WELLINGTON, New Zealand (AP) — From Sunday, workers at the main United States base in Antarctica will no longer be able to walk into a bar and order a beer, after the U.S. federal agency that oversees the research program decided to stop serving alcohol. McMurdo Station will not be going entirely dry, the National Science Foundation confirmed. Researchers and support staff will still be able to buy a weekly ration of alcohol from the station store. But the policy shift could prove significant because the bars have been central to social life in the isolated environment.

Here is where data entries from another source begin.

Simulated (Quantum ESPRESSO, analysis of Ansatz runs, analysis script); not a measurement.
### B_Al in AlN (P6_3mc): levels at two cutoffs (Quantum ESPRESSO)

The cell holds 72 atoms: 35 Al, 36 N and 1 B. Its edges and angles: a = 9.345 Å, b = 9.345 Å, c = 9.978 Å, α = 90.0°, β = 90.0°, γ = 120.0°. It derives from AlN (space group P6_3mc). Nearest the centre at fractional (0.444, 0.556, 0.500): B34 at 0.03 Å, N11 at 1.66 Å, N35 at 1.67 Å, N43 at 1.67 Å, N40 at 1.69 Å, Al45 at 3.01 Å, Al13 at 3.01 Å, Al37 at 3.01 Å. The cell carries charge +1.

The changes come as concerns grow that sexual misconduct has been allowed to flourish at McMurdo. An investigation by The Associated Press last month uncovered a pattern of women who said their claims of harassment or assault were minimized by their employers, often leading to them or others being put in further danger.
In some of the cases outlined by the AP, alcohol played a role. But the NSF told the AP the changes involving alcohol were related to morale and welfare at the base, and were not aimed at preventing sexual harassment or assault. Under the new rules taking effect Sunday, workers will be able to order only alcohol-free drinks at McMurdo’s two main bars, Southern Exposure and Gallagher’s. They will still be able to bring their own alcohol to drink at the bars. A third venue which also served alcohol, the Coffee House, will become entirely alcohol-free but will now stay open for workers to visit any time of the day or night.
The current alcohol ration allows Antarctic workers to buy up to the equivalent of 18 beers each week, or three bottles of wine, or a 750 milliliter (25 ounce) bottle of spirits. The NSF said it’s also instituting several new measures during the current southern hemisphere spring and upcoming summer that are aimed at preventing sexual harassment and assault at the base, where typically around 70% of workers are men. These include enhanced training, a new survey to collect data and monitor trends, and visits to the ice from experts.
Karen Marrongelle, the NSF’s chief operating officer, said it was committed to ensuring a safe environment wherever science or education was conducted. “We will not rest until we are confident that every member of the Antarctic community feels safe and supported,” she said in a statement.
The NSF published a report in 2022 in which 59% of women said they’d experienced harassment or assault while on the ice, and 72% of women said such behavior was a problem in Antarctica. Last year, the NSF created an office to deal with such complaints, provided a confidential victim’s advocate, and established a 24-hour helpline.
The AP investigation found a pattern of problems at McMurdo. One woman who reported a colleague had groped her was made to work alongside him again. Another woman who told her employer she was sexually assaulted was fired two months later. Another woman said bosses at the base downgraded her allegations from rape to harassment.